Reported: 2011-06-28 14:01 UTC by Ken Taylor
Modified: 2015-05-18 21:23 UTC
See Also:
GNOME target: ---
GNOME version: ---



Description Ken Taylor 2011-06-28 14:01:29 UTC
If I make a connection to a server over ssh and do NOT chose to "[ ] Use GNOME Keyring Manager for authentication" and supply the password in the gnome-commander dialog I find that the password is stored in ./gnome-commander/connections in plain text. This is a security flaw.

I am running gnome-commander 1.2.8.9 on Ubuntu 10.04.  I have seen this behavior on other versions of gnome-commander on other Linux operating systems. I can do a more extensive investigation and show which versions and distros if that would be of assistance. 

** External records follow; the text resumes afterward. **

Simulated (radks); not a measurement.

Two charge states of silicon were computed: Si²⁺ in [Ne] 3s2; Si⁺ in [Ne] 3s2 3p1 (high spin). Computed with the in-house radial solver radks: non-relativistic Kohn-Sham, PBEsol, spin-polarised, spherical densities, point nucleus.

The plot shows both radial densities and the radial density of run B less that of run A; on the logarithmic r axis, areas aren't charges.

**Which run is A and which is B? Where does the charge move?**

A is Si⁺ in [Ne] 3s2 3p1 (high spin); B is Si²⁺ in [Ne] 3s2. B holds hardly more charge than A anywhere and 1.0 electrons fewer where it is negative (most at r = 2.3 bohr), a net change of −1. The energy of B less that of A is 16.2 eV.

If I tell gnome-commander to "[X] Use GNOME Keyring Manager for authentication" it does not save the password in the Gnome keyring manager and asks me for the password each time. I do not know if this is a gnome-commander bug or a Gnome keyring manager bug.  Either way I would much rather be prompted for a password when I restore a saved connection than to have the password store in a non-secure way.
Comment 1 epiotr 2011-07-03 12:35:28 UTC
Confirmed - NOT choosing GNOME Keyring Manager causes gcmd to store passwords in plain text. gcmd could use some cryptography here, but I wouldn't like to duplicate here functionality of GNOME Keyring Manager... Any ideas are very welcome.

As for Gnome keyring manager usage - it should use it for accessing stored passwords and this is how it works for me (FC13) - keyring asks for its master password once and silently opens all connections.

Definitely the problem needs some more investigation.
Comment 2 Ken Taylor 2011-07-03 13:43:47 UTC
Thanks for the response epiotr.  Gnome-commander is one of my most used programs. I have tried several other Norton Commander like programs and none are as full featured. Thank you for all your good work.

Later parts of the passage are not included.